Opportunities in ASEAN economic integration must be seized, not feared, says govt think-tank

Published by rudy Date posted on June 23, 2014

MANILA – The ASEAN Economic Integration (AEC) offers immense business opportunities that both the government and the private sector must exploit to fully benefit from its advantages.

This was underscored in a regional forum on the ASEAN Economic Community organized by the National Economic and Development Authority (NEDA) Regional Office 9 with the participation of state think-tank Philippine Institute for Development Studies (PIDS) and the Department of Trade and Industry (DTI) regional office in Zamboanga City.

PIDS Senior Research Fellow Erlinda Medalla stressed the need to do more to take advantage of the opportunities from AEC.

The AEC does not only reduce tariffs but also promote trade facilitation. It commits the country to implement reforms on customs modernizations and establishment of a national single window and an ASEAN Single Window, she said.

Single window

“National single window is a single submission and accelerated processing of applications of licenses, permits, and other authorizations required prior to undertaking a trade transaction, while the ASEAN Single Window is a regional initiative that integrates the national single windows of ASEAN countries,” she said.

Medalla has been pushing for the implementation of a national single window to speed up data processing and cargo clearance procedures. “This would have positive impact on the cost of doing business, not just for large industries, but more importantly for micro, small, and medium enterprises.”

She added that the country needs to step up in educating and informing the public about the benefits of the coming integration. “There is a need for greater information and education campaign to help small and medium enterprises get linked to the supply chain and receive support from all sectors. An agro-industry roadmap would also be a great help,” she said.

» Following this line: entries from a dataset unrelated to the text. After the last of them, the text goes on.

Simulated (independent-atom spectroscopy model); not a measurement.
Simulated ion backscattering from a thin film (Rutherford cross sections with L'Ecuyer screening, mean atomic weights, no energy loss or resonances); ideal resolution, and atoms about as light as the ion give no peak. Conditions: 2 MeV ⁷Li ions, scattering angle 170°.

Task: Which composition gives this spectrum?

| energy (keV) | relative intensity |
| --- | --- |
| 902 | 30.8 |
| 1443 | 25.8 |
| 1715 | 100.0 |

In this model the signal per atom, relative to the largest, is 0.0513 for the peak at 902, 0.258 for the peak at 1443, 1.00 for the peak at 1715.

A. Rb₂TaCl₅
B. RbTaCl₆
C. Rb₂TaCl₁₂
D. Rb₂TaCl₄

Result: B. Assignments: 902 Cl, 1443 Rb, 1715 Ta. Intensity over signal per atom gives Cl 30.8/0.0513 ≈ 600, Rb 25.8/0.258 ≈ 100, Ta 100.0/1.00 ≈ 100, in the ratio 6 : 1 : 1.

DTI Assistant Secretary for Industry Development and Trade Policy Perry Rodolfo said that in 2010, duties for 98.63 percent of Philippine products are already at zero percent. “As of 2010, all duties have been eliminated for agricultural and industrial products except for live swine, live chicken, meat of swine, meat of chicken, cassava, sweet potatoes, maize, rice, and sugar,” he said.

Senen Perlada, Director of Export Marketing Bureau of DTI, said vast trading opportunities will come with the integration. “We should not limit our markets only to 100 million Filipinos considering that ASEAN has a combined GDP of USD 2.4 trillion as of 2013. About 67 million households in the ASEAN are now part of the consuming class,” he said.

Available markets

Perlada cited as an example a firm in General Santos City that shifted from exporting tuna to frozen smoked salmon. The firm imports zero-tariff salmon from New Zealand and then processes it for export to free trade agreement (FTA) partners.

Another example is Universal Robina’s C2 Green Tea. C2 is now one of the largest in the Vietnamese bottled green tea market, Perlada said.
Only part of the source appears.